• U.S.

War II, Phase II

3 minute read
TIME

The second six months of war last week began for the U.S. at the point where the first six months should have started. The loss of the Philippines, of Guam and Wake, had not been undone. But Midway was what Pearl Harbor should have been. The two canceled out. In three days of concentrated destruction off Midway, the U.S. had restored the balance of Pacific naval power. Thus for the U.S. began Phase II of the war.

The signs of Phase II were everywhere apparent. In one day came news that a fourth U.S. expeditionary force—”the greatest American convoy that ever crossed the Atlantic”—had landed in northern Ireland; that a fleet of four-motored U.S. bombers, flown by U.S. crews, had gone a-bombing over the Black Sea. The U.S. had reached out to the enemy. The problem now: to strike effectively, to carry the war to the enemy.

Offense requires power and weapons in quantities which the nation, for all its strength, has not yet got. There will have to be many more incidents such as that which took place in the Battle of Midway, when squadrons of the new Grumman Avengers—swift, long-ranged, deadly—the first batch to come from the factories, went out, fresh from the assembly lines, to finish off the enemy. For in this second phase the U.S. must take the initiative, must drive the invaders back over their bloody roads of conquest.

On one front the U.S. must show its capacity to drive the invaders not only from the Attu and Kiska Harbor in the Aleutians, from Wake, from Guam, from the Philippines, but to conquer them in their own islands. To do so, U.S. armadas, in the air and on the sea, must move west, reversing the present tactical advantages. The U.S. must take the risks which Japan has so far taken, must successfully drive across the Pacific 2,575 miles from Midway to Tokyo.

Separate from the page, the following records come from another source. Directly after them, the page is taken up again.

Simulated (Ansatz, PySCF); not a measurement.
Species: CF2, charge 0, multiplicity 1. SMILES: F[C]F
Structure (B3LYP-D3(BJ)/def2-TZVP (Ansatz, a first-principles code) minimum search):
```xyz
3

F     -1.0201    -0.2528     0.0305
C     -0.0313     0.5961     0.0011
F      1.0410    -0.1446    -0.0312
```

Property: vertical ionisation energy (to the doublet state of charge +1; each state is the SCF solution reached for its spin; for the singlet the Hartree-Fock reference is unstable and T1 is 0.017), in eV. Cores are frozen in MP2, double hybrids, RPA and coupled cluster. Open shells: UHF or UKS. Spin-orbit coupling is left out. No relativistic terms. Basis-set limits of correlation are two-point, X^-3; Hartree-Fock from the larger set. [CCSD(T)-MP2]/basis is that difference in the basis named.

On the other front, the task of carrying the war to Germany is even greater. If Germany is to be ruined from the air, the task of creating the necessarily vast U.S. air fleet in Britain will be terrific—yet small compared to the task and the risk of establishing a second front on the Continent.

When Russia’s Premier Molotov flew home from Washington he took an “understanding . . . with regard to the urgent tasks of creating a second front in Europe in 1942.” If this urgent task—to land on the Continent to keep the Nazis from crushing Russia and turning their full strength against the U.S. and Britain—becomes a necessity this summer, the second front may be launched before the U.S. and Britain feel able to do so successfully. Such a “sacrificial second front” would have the attendant risks of heavy losses and of heavy drain on the United Nations’ growing military might.

Having fought its way out of the first phase of the war, the U.S. could rejoice at having got from the frying pan into the firing line.